The southern Syrian district of Suwayda, with its Druze majority, has seen important developments in the past month. Local armed factions eliminated the Quwwat al-Fajr, or Forces of Dawn, militia—a local regime-supported group that had reportedly engaged in kidnapping and illicit dealings, including drug trafficking. This occurred in a larger context of instability, insecurity, and the proliferation of armed groups amid the breakdown of state authority in Suwayda.
The collapse of Quwwat al-Fajr was significant from a local perspective. But in the larger scheme of things, it was part of a process in which competing powers, Syrian and foreign, are trying to reshape the situation not only in Suwayda but in all of southern Syria.
As of July 23, the Damascus-Suwayda road was closed for few days at two points, in the villages of Atil and Shahba. Raji Falhout, the leader of Quwwat al-Fajr, had kidnapped members of the Tawil family, which hails from Shahba, and held them in his headquarters at Atil. His men had also closed the road to Damascus in search of more members of the family and other villagers from Shahba. In response, the Tawil family also closed the Damascus road that passed through their village, and took four hostages of their own to make an exchange. This was not unusual. Kidnappings for ransom and counter-kidnappings have been common occurrences for some time in the region. What was unusual was how it all ended.

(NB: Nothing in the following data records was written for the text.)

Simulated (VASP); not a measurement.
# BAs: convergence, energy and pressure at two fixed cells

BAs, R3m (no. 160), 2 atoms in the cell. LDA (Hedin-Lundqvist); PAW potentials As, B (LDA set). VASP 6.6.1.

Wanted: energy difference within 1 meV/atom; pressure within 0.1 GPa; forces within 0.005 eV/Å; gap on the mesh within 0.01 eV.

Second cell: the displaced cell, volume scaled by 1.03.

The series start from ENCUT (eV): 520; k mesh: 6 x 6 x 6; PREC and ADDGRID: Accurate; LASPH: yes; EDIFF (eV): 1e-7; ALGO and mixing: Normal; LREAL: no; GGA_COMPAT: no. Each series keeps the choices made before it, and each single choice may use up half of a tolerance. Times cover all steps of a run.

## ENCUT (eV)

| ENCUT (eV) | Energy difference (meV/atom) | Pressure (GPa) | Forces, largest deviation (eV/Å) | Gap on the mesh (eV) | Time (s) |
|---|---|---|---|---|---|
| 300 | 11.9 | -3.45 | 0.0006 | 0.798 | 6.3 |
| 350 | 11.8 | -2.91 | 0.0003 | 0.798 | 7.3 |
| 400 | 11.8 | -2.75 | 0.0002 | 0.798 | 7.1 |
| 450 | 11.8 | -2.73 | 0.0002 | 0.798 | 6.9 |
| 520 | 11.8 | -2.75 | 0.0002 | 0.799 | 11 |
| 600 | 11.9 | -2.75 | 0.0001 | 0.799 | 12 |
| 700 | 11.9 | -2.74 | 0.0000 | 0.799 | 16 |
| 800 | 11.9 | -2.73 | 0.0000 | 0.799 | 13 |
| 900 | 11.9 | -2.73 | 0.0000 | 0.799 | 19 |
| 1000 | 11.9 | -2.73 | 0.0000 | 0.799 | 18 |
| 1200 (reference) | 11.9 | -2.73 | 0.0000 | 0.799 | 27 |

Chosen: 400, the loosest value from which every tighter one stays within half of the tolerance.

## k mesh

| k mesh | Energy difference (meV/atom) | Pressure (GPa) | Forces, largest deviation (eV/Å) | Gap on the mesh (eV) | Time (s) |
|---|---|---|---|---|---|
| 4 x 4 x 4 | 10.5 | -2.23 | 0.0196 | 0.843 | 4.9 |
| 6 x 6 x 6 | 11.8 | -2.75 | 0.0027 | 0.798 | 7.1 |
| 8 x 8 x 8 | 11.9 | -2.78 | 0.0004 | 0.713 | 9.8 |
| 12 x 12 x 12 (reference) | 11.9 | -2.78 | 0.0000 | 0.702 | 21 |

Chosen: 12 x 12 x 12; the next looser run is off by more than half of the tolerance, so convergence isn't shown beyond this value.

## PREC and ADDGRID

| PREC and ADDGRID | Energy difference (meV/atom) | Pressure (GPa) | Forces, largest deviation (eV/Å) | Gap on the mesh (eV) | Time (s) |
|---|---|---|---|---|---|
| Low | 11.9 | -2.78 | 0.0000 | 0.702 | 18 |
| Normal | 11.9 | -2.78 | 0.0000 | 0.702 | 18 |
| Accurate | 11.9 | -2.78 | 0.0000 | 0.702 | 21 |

After the failure of mediation efforts to resolve the crisis peacefully, several villages, along with Shahba, mobilized to attack Falhout’s armed group. Rijal al-Karameh, or Men of Dignity, which is reportedly the best armed, largest, and most organized local armed group in Suwayda, took the lead with the blessing of Druze religious leaders. By July 26–27, Falhout was on the run, and his headquarters in Slim and Atil had been captured. Several of his men were taken prisoner, while some were later executed and their bodies disposed of in the center of Suwadya. Following this confrontation, Druze religious leaders supervised the dissolution of several other small armed groups associated with Military Intelligence.
The regime avoided an escalation. It did not protect Falhout’s militia, who was depicted by some pro-regime outlets as an outlaw who had once enjoyed regime support, but lost it after engaging in drug trafficking and kidnapping civilians and members of the military. More importantly, the regime removed the head of the local Military Intelligence branch, Brigadier General Ayman Mohammed, who had been accused of nurturing local armed groups like Falhout’s. The move was designed, presumably, to absorb local anger, yet it is unlikely to change very much.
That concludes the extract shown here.